Question – how can I evaluate an expression into a method, compile it, and then directly manipulate the compiled version (lower than AST) to create another slightly modified method faster than re-compilation?
I need to squeeze performance for it, as slightly modified methods will run as part of evolutionary algorithm.
Let’s say I have this function:
(for the sake of simplicity)
function calc(myinput::Float32)::Float32
myplus = Float32(1.0)
mymul = Float32(2.5)
return (myinput + myplus) * mymul
end
I want to generate different versions of it, for different values of myplus
and mymul
.
Note - have different methods, not one method with them as parameters.
The common way is to build an Expr:
function get_calc(myplus::Float32, mymul::Float32)::Expr
return :(
function calc(myinput::Float32)::Float32
return (myinput + $myplus) * $mymul
end
)
end
It’s even possible to use RuntimeGeneratedFunctions.jl to making callable methods from Expr in runtime without world-age problems.

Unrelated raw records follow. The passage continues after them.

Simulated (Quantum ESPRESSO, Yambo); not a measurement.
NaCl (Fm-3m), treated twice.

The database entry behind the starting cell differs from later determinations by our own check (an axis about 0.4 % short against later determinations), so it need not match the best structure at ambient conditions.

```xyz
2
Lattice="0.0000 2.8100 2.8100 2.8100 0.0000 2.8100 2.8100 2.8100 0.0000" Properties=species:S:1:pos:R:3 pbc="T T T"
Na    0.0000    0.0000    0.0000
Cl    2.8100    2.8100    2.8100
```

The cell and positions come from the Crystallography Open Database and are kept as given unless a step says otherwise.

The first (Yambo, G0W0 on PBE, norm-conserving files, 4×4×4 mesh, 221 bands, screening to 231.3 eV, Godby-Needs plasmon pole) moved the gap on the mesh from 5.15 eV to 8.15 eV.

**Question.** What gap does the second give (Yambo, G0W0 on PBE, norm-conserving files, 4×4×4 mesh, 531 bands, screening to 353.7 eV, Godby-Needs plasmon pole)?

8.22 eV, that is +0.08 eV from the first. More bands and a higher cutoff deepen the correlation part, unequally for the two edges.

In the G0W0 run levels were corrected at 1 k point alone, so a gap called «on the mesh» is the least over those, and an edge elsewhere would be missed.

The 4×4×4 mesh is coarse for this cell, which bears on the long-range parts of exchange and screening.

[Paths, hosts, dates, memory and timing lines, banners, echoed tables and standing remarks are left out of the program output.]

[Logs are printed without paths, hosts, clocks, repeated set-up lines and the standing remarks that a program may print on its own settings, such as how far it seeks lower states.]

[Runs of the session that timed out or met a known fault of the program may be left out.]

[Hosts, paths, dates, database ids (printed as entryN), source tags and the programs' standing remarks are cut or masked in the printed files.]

However, when profiling and running this for 10M times, profiler says that 99% time is spent on compilation. Which makes sense.
Any way to reduce compilation and edit compiled code directly?
Working end-to-end example which I want to run faster:
using RuntimeGeneratedFunctions
RuntimeGeneratedFunctions.init(@__MODULE__)
function get_calc(myplus::Float32, plusop::Expr, mymul::Float32, mulop:: Expr)::Expr
return :(
function calc(myinput::Float32)::Float32
v1 = myinput
v2 = $myplus
v3 = $mymul
$plusop # v4 = v1+v2
$mulop # v5 = v4*v3
res = v5
return res
end
)
end
get_calc_func(myplus, plusop, mymul, mulop) =
@RuntimeGeneratedFunction(@__MODULE__, get_calc(myplus, plusop, mymul, mulop), opaque_closures = false)
function find_calc()
bestres = typemin(Float32)
for myplusop in [:(v4 = v1 + v2), :(v4 = v1 - v2), :(v4 = v2 - v1)]
for mymulop in [:(v5 = v4 * v3), :(v5 = v4 / v3), :(v5 = v3 / v3)]
for myplus in range(-100f0, 100f0, length=100)
for mymul in range(-5f0, 5f0, length=30)
mycalc_expr = get_calc_func(myplus, myplusop, mymul, mymulop)
for myinput in range(-10, 10, step=50)
res = mycalc_expr(myinput)
if res > bestres
bestres = res
end
end
end
end
end
end
return bestres
end
@time find_calc()
# 71.370488 seconds (242.33 M allocations: 13.223 GiB, 5.51% gc time, 98.26% compilation time)
Note that plusop
and mulop
and generic Expr working on any local variable inside calc()
, not limited to specific operations, so they can’t be represented by an operation tree etc.